Add `maxCount` for StorageBuckets

ayuishii commented 3 years ago

Allow user agents to decide a maximum number of Storage Buckets for an origin. maxCount attribute will inform developers of the maximum number of buckets an origin is allowed to have at any one time.

asutherland commented 3 years ago

I very much share the concern that it needs to be clear to site authors that the number of buckets isn't something they need to be particularly concerned about, lest they bias towards using a small number of buckets and defeating the benefits of multiple storage buckets.

Also, it's not clear from the text here if this is intended to be an implementation hard limit or some type of quota mechanism?

At a higher meta level, it seems like it would be great to have some guidance about what's the right size for a bucket. For example, if writing an offline music application, there are some pretty clear hierarchy levels at which to make the cut:

All: All music in 1 bucket!
Per-artist: Each artist goes in their own bucket.
Per-album/playlist: Each album/playlist goes in its own bucket. (Per discussions about Blobs and IDB de-duplication, for cases where songs are duplicated between different playlists, the browser could de-duplicate under the hood to the extent possible, but should still charge full quota usage for each bucket.)
Per-song: Each song goes in its own bucket.

My intuition is that per-album/playlist is the right balance.

More general guidance for when there isn't as clear domain alignment would be that buckets make sense as soon as the amount of data we're talking about reaches 10 MiB. This might be an alternate means of dealing with the bucket limit issue. We define buckets to take up a minimum quota usage of 10MiB (or other value) and that therefore you may be limited in how many buckets you can create by the quota granted to your origin through implicit and explicit user interaction.
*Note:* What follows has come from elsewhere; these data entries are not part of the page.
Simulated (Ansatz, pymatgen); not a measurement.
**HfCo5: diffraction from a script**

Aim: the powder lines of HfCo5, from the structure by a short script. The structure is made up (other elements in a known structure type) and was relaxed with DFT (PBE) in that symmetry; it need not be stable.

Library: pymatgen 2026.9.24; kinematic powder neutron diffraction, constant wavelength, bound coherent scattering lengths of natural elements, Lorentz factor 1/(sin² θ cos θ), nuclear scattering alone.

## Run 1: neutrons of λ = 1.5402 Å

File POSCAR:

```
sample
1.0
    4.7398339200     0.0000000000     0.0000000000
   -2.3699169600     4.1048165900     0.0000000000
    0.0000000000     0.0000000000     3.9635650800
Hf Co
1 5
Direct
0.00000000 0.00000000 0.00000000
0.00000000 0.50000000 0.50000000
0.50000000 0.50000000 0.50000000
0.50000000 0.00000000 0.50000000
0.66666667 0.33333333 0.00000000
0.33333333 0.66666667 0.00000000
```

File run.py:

ayuishii commented 3 years ago

Thank you for the thoughts @mkruisselbrink & @asutherland ! Added some of my personal thinking here, but would be awesome to get alignment on this point 🙂

An implementation supporting 2 buckets is likely quite different from an implementation supporting 1000 buckets.

Thats a good point... thanks for pointing this out. Anything too low seems like it would disincentives the API usage, but too many would also create a poor experience. Instinctively I think 10 seems like a reasonable limit. But open to thoughts.

if this is intended to be an implementation hard limit or some type of quota mechanism?

My initial intent was to have a hard limit, so an origin won't be able to abuse the API by creating thousands of buckets, which could affect the performance of other sites.

At a higher meta level, it seems like it would be great to have some guidance about what's the right size for a bucket.

Thats a good point.. In your example for the music application, my personal thoughts are that buckets would be divided in bigger groups. Buckets divided by function & importance / expected life. A bucket for user's personal playlists that are in heavy rotation (that you'd prefer never to be evicted), a bucket for recommended playlists for the week (that may expire after a week) etc. But something with a completely different function like analytics would have its own separate bucket that can be deleted/evicted independently.

But at the same time I also wouldn't want to add something that would disincentivize its usage. Whether by hard limit or quota mechanism, curious about what you think on how many buckets you'd expect an origin to be able to have at any one time?

We define buckets to take up a minimum quota usage of 10MiB (or other value) and that therefore you may be limited in how many buckets you can create by the quota granted to your origin through implicit and explicit user interaction.

How do you see the creation limit being expressed in this scenario? Do you see it erroring on bucket creation once it has been reached?

asutherland commented 3 years ago

An implementation supporting 2 buckets is likely quite different from an implementation supporting 1000 buckets.

Thats a good point... thanks for pointing this out. Anything too low seems like it would disincentives the API usage, but too many would also create a poor experience. Instinctively I think 10 seems like a reasonable limit. But open to thoughts.

One of my take-aways from discussions in the ServiceWorkers WG was that teams within a company that operate sub-sites within a single origin may not operate under a global coordination scheme. Having developers have to worry about how to divvy up a resource that there's potentially only 10 of seems like it would encourage people not to use buckets except in very exceptional cases.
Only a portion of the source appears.